The title When Helping Hurts is a bit jarring at first glance. Is it possible to hurt the poor in the process of helping them? Can one even cause harm inadvertently? These questions, among others, are addressed in this book along with many helpful ways that one can help the poor without causing lasting harm.
Chapter 1 looks to Scripture to answer the question of why Jesus came to earth. Jesus, reading from Isaiah, says:
“The Spirit of the Lord is on me, because he has anointed me to preach good news to the poor. He has sent me to proclaim freedom for the prisoners and recovery of sight for the blind, to release the oppressed, to proclaim the year of the Lord’s favor. The eyes of everyone in the synagogue were fastened on him, and he began by saying to them, Today this scripture is fulfilled in your hearing.” (Luke 4:17-21).
This prophetic word was indeed good news for the poor. Jesus showed that the Kingdom of God was not only a future reality, but one which would bring freedom, sight, release, and the Lord’s favor. If Jesus was sent to preach good news for the poor, is that the church’s calling as well? The World Bank conducted a study where they asked sixty thousand people from sixty low-income countries the question “What is poverty?” (p. 49). Some keywords people used to express their situations were: “shame, inferiority, powerlessness, humiliation, fear, hopelessness, depression, social isolation, and voicelessness” (p. 51). While one’s first reaction may be to describe poverty as a lack of financial means, the poor themselves describe poverty in a very different way. Finances alone will not free the poor from their bondage. However, Jesus has good news. He proclaims freedom!

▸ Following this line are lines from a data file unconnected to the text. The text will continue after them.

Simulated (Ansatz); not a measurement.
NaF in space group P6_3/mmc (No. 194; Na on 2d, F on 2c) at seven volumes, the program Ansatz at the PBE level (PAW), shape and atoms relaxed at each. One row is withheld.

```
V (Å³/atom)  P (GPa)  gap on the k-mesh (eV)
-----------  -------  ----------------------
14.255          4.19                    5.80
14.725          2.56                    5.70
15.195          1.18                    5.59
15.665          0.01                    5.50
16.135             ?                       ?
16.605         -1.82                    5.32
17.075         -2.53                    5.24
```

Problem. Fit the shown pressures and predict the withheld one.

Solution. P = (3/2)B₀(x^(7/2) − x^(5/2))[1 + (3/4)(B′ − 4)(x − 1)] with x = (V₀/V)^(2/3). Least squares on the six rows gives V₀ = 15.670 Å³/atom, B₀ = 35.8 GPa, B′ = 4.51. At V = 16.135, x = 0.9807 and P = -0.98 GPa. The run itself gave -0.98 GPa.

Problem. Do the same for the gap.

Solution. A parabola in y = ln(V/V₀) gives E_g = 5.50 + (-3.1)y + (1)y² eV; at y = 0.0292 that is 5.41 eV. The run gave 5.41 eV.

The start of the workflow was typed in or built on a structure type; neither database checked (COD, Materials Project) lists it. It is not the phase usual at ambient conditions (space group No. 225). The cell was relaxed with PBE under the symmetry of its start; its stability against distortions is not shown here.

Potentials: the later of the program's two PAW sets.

The authors state that God created “four foundational relationships for each person: a relationship with God, with self, with others, and with the rest of creation” (p. 54). For one to be relationally whole, there needs to be harmony in all of these key relationships. When poverty is assessed by this rubric, it is fair to say that everyone is experiencing some level of poverty. A definition of poverty is: “Poverty is the result of relationships that do not work, that are not just, that are not for life, that are not harmonious or enjoyable. Poverty is the absence of shalom in all its meaning” (p. 59). The goal must be to bring people to a place of healing in all of their relationships for change to happen.
But possibly you are still asking, “How can one hurt the poor while trying to help them?” In chapter 4 the authors make a distinction between relief, rehabilitation, and development. In their words, relief is the “urgent and temporary provision of emergency aid to reduce immediate suffering from a natural or man-made crisis” (pp. 99-100). Rehabilitation follows relief with the goal of moving them along in the recovery process. Development is the ongoing process that moves people into the right relationship with God, self, others, and the rest of creation. Many times relief is given to people who need development. The result is often chronic dependence on outside resources. The author’s challenge is to carefully assess the situation before quickly handing out aid to people.
The authors are in favor of using “asset-based community development” (ABCD) to help people be reconciled in their relationships (p. 119). This approach recognizes that God has blessed every society with assets. The common approach when arriving in a materially poor area is to see all the needs in that area. In contrast, those doing ABCD assesses the current assets that people already have that can be stewarded better. The ABCD approach focuses on building upon what is already there while not trying to bring in outside resources.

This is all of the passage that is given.